Chinese authorities say 83 people will face charges over their involvement in riots early last month in Xinjiang. The list of suspects includes members of China's Muslim minority group, the Uighurs, as well as Han Chinese suspects.

Prosecutors in Xinjiang's capital of Urumqi say the Han and Uighur suspects will face a wide range of charges, from intentional homicide and injury to other robbery, vandalism and inciting ethnic tensions.

Unrest in Xinjiang began July 5 when a protest by ethnic Uighurs in Urumqi turned violent. Uighurs and Han Chinese clashed during the riots.

Officials did not say how many of the suspects were ethnically Han or how many were Uighurs. The number of the dead, injured and detained has been a heated point of debate between the Chinese government and overseas Uighur groups since the riots occurred.

Dilxat Raxit, the spokesman for the World Uighur Congress, says the fact that Han Chinese are among those charged gives him little assurance that the investigations of the riots will be fair.

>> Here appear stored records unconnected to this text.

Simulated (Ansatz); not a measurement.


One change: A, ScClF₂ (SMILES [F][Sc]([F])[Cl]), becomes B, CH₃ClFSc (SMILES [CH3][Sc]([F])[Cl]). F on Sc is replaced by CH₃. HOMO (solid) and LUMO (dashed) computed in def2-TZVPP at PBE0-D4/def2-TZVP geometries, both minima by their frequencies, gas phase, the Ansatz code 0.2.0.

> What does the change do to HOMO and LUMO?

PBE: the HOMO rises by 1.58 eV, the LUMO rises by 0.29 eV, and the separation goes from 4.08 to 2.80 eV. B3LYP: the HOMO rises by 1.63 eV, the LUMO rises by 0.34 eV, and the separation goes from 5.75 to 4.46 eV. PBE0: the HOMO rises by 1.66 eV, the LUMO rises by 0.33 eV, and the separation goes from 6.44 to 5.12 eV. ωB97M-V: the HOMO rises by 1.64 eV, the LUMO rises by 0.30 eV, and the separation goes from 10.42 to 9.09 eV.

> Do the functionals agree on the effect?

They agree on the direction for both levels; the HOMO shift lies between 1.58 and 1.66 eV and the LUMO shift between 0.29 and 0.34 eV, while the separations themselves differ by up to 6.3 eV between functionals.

Dilxat says he is extremely worried about those who have been detained and will be put on trial because he believes they will not receive the legal support they need. He says that in China's legal system there is no real legal process for Uighurs who have been sentenced, only political considerations.

Prosecutors tell Chinese state media they expect to file more indictments.

In addition to announcing the number of suspects, Chinese authorities now say that 718 people have been detained.

Previously, officials put the number of detained at more than 1,700. It was not immediately clear why there was a discrepancy or whether some had been released.

Dilxat says an independent United Nations investigation into the incident is needed because the sole source of information is the Chinese government.

Dilxat says that his group cannot believe the figures that have been released. He says numbers, such as the detainment of 718 people, are just an attempt by the government to cover up the larger number of Uighurs detained following the incident.

The exiled leader of the World Uighur Congress, Rebiya Kadeer, says as many as 10,000 have gone missing since the unrest. China calls the claim groundless.

China accuses Kadeer and the World Uighur Congress of orchestrating the violence in Xinjiang from overseas. It has enlisted her family to blame her for the unrest, publicizing their comments in state media.

Speaking Wednesday in Australia, where she is attending a film festival, Kadeer accused China of carrying out "psychological torture" on her children by forcing them to denounce her.

Kadeer says the Chinese government's attempts to turn her children against her are inhuman.

The Uighurs, a mostly Muslim Turkic-speaking people, make up nearly half of Xinjiang's 20 million population. They have complained for years of being marginalized due to the influx of Han Chinese, China's dominant ethnic group.